But the one constant in our industry's modern history is that everything starts with a rig drilling a hole in the earth. A long uninterrupted data-set makes rig counts useful context even though rigs are now less relevant to production than completions.
Last week, the total US drilling rig count fell to a record low since Baker Hughes began tracking the data in 1949. Even if we adjust today's record low rig count of 480 upwards by a liberal 30% for drilling efficiency gains, it would still be lower than just about any other time in recorded US drilling history.
Although we don't have consistent records of active rig counts prior to 1949, we believe the total US drilling rig count hasn't been this low since the inception of the modern US oil industry - about the same time that Abraham Lincoln was sworn in as the 16th US president.
In 1859, Edwin Drake famously used a rig to drill the first successful well in Pennsylvania. His success marked the beginning of the oil drilling industry, and the number of active drilling rigs grew quickly, turning the Appalachian Basin into a leading oil producer (supplying half the world's oil).
By the time Abraham Lincoln was inaugurated as US president in 1861, the US rig count (albeit comprised of wooden derricks, not the highly engineered steel of today) was very likely either at or above today's levels and climbing. We believe that no other downturn since the modern US drilling industry began has taken the US drilling rig count as low as current levels. Doing more with less (ie technology) plays a role, but so too does the worst downturn in the industry's history.
Weekly North American Rig Count Statistics
Last week, the total US rig count fell 9 rigs to 480. The US land rig count fell 13 rigs to 450. The North America rig count fell 40 units last week with declines coming all across the market. WTI is in the high-$30s as of this writing, skewing rig count direction lower and below expectations for the rest of 1H16.
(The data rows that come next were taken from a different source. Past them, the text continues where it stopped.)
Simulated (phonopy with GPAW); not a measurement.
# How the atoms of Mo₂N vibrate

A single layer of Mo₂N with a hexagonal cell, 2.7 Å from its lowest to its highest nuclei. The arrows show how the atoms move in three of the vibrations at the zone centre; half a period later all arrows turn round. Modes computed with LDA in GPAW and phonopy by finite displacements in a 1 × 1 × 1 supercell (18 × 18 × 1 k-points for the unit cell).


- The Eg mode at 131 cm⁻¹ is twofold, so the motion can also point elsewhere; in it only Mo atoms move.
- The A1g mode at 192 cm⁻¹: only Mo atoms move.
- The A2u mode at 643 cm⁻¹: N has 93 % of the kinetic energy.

The Independent E&Ps are cutting capex even more than we expected, and spending declines this year will likely be 40-50% below 2015 in the aggregate. While the weekly figures will ebb and flow, current oil price levels delay rig count stability. The 400 rig count level for US land will be tested soon. We believe current levels are not sustainable and will translate into a meaningful production response later this year and in 2017.
In Canada, the rig count fell 31 rigs to 98 for the week.
A regional summary of rig counts by key basins is below. With 152 rigs working, the Permian is still the most active basin, but it was down 6 rig on the week. The Eagle Ford, with 43 rigs running, is the second most active basin, and it was down 3 last week. With 32 rigs running, activity in the Bakken was down 1 rig last week.